Sitemap.xml, should links be ended with "index.html"?

Hi, the sitemap.xml that rapidweaver generates automatically puts “index.html” at the end of every listed link, that did’t seem correct to me, as I want Google to index the pages without it, so I generate a sitemap.xml with some website that creates it for me, and the copy the content to the sitemap.xml file.

Am I doing it right?

Hi @santi,

With extensions is correct.

You want spiders to index the content of your pages, not the folder they reside in on the server. Note that Google will always look for html, php or htm file regardless of what the sitemap file tells it to do, but other spiders may not. To be sure and compliant, you should specify the full path and filename.

Cheers,
Erwin

But what if the URL is canonicalized? I have canonical tags in my pages so that those “index.html” URLs don’t get indexed instead of the real ones.

I have read this on a website:

"Your XML Sitemap should only contain URLs you wish for search engines to index. If a URL is canonicalized, this is an explicit statement to search engines that you do NOT wish for the URL to be indexed, and instead wish for the canonical URL to consolidate indexing signals.

As such, including a canonicalized URL in a sitemap provides conflicting information to search engines, and may impact what they consider is the canonical URL, which may in turn mean that unintended URLs get indexed"

Are you sure you’re reading that correctly?

That merely states which links you should and should not include in sitemap.xml, not whether you should add the index file to the URL or not.

Specifically for Google, it really doesn’t matter unless your URLs end in something different than index.htm(l) or index.php files, which is bad practice anyway (but can sometimes be necessary). Google will look for any index.php, index.html or index.htm file in any directory that you include in the sitemap (and, secretly, in any directory - they’ll just not display those in search results).

But the search indexing world is bigger than just Google. You’ll find that every day, a few hundred spiders will crawl your website. Some of those spiders will only index full URLs, and so will only index a page if you include the file at the end of the path in the URLs in your sitemap.

So, in short:

If your contact page is website.ext/contact/, Google will find the index.php file inside and index it, but some search engines might not.

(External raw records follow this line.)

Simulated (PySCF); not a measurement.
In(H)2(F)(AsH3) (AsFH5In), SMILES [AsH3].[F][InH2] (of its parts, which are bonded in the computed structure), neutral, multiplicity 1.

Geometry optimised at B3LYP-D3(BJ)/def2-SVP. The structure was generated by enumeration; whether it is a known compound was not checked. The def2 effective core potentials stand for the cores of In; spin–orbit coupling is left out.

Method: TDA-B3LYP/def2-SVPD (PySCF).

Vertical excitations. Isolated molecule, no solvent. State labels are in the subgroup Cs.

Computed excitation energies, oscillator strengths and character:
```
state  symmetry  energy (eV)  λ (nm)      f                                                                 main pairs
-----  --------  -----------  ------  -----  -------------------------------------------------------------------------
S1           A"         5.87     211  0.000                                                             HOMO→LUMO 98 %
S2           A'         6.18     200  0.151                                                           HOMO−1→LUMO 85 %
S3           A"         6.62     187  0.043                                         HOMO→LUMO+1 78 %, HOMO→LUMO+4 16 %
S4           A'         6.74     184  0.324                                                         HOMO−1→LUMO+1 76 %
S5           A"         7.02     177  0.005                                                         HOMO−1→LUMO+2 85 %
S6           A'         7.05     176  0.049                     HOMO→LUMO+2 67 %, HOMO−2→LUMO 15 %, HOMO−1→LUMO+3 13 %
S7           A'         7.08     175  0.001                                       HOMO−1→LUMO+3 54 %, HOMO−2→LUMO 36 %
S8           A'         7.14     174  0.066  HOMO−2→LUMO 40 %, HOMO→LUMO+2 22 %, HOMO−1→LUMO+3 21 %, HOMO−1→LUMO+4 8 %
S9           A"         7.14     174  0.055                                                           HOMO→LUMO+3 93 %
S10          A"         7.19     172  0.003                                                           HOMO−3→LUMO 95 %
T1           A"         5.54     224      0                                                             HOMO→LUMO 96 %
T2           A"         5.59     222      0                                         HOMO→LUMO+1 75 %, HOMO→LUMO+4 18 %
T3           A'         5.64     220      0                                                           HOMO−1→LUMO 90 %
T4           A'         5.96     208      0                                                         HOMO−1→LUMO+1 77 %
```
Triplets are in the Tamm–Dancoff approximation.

If your contact page is website.ext/contact.php, google won’t index it unless you include the full path in your sitemap.xml

If your contact page is website.ext/contact/contact.php the same applies. If there happens to be an index.html, index.htm, or index.php file in that same directory (perhaps left over from earlier publications), Google will index that instead if you don’t specify the full path in sitemap.xml.

Best practice remains to include the filenames in sitemap.xml, although I do admit not always doing that either (if I know there won’t be conflicts and the client only prioritises Google oriented SEO).

Cheers,
Erwin